No one likes to read manuals to find out how to use a system. This is especially true of programming interactive applications which are both exciting and complex. Certainly good examples are helpful and here we try to collect some simple but illustrative examples of Trestle. Trestle is a library written in the Modula-3 programming language that provides portable access to windowing system functions that work across Microsoft Windows or X Windows.

Trestle is a Modula-3 library for access to the native window system. Trestle is a collection of interfaces structured around a central abstract type: a virtual bitmap terminal VBT, which represents a share of the workstation's screen, keyboard, and mouse. This abstraction makes Trestle unique and removes it from the low-level abstraction of the X Window System. The programmer can learn the Trestle abstracts and ignore the underlying reliance on X11 or Win32. Indeed, it does not matter if the X Window System or Microsoft Windows is running underneath.

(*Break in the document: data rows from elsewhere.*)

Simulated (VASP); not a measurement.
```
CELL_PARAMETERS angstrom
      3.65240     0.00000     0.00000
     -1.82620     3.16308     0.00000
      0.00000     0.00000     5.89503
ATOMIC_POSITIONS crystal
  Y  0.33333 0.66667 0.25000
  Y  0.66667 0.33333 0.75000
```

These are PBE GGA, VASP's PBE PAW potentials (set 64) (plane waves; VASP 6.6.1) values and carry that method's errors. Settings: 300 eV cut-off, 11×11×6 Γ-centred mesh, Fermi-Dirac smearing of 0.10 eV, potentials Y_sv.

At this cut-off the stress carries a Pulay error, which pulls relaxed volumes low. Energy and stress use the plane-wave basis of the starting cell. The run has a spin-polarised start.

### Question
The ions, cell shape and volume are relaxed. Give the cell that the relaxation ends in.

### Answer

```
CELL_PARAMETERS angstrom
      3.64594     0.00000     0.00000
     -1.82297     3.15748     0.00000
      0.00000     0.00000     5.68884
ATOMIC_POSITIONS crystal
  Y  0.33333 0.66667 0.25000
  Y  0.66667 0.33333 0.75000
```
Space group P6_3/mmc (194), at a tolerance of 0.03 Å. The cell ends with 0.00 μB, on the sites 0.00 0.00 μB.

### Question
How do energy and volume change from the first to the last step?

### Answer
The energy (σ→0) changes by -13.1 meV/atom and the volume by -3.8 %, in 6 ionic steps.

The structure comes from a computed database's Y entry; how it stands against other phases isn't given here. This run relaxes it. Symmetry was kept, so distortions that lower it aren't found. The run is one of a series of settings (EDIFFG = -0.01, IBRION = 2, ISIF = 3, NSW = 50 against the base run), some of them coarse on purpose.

A number of references for Trestle and its VBT kit are available here. The reference manual for Trestle is a DEC technical report:

Mark Manasse and Greg Nelson. Trestle Reference Manual. SRC Report 68, DEC Systems Research Center, Palo Alto, California, December 1991.
Another technical report documents VBTKit. VBTKit is another set of modules and a library that extends Trestle.
Mark Brown and James Meehan. VBTKit Reference Manual: A toolkit for Trestle. DEC Systems Research Center, Palo Alto, California, March 1993.